A year of full-time day trading
I took a year off work to learn as much as I could about day trading. Now I'm hooked.
Here's the story of those 12 months, broken into a few phases:
Phase -1: Working full-time: Strategyless, riskless tradevesting
Phase 0: Quitting my job: the plan for a year off
Phase 1: Writing a trading bot
Phase 2: Expanding the bot's arsenal
Phase 3: Bionic trading: the part human, part bot partnership
Phase 4: A spoonful of Options
Phase 5: Working full-time: Strategyless, riskless tradevesting V2.0
Phase ++: Next steps
This is not a tutorial, it doesn't give any specifics about any strategies, nor is it insights into my bank account. Get those dollar signs out of your eyes. It is purely an overview of the journey I took.
If you're still interested in learning some of what I learned, grab a snack! βοΈ
Phase -1: Working full-time
Strategyless, riskless tradevesting
This surprises some people, but I am quite risk-averse, especially with finances.
I was working full-time as a software engineer at a large company. The stock portion of my compensation fluctuated like crazy, and I wanted to learn how to take advantage of that, but also didn't want to do anything dumb. So here's what I was doing...
But first, some definitions.
Investing: π it's like marriage. You pledge to have and to hold a high-quality company or ETF for life... or until retirement.
Day trading: π it's like a one-night stand. You want whatever's hot in the moment. You're in and you're out in the same day, and you don't care if you ever see them again.
Swing trading: somewhere in the middle; these trades typically last days or weeks, possibly months.

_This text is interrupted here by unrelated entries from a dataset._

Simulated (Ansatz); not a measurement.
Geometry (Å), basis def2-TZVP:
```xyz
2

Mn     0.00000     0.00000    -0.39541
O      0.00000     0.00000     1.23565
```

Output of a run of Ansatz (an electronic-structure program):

While working, I was toying around with a combination of swing trading and investing:
Strategy 0: Timing the market on safe stocks
The idea here was simple: try to buy low and sell high on the stocks that I would be investing in anyway, but never realise a loss.
Instruments:
- ETFs and Individual stocks on the NYSE and NASDAQ that I would otherwise be investing in til retirement. Think the S&P 500, Nasdaq 100, Apple, Google, Amazon... (I'm a software person okay?)
Rules:
- Never realise a loss, ever. If we enter some 2001-esque crash and it requires holding til retirement, so be it.
Rule No. 1: Never lose money.
- Warren Buffett
Risk:
- There was no risk of loss, really, other than what I would've already been exposing myself to if I was being a normal investor.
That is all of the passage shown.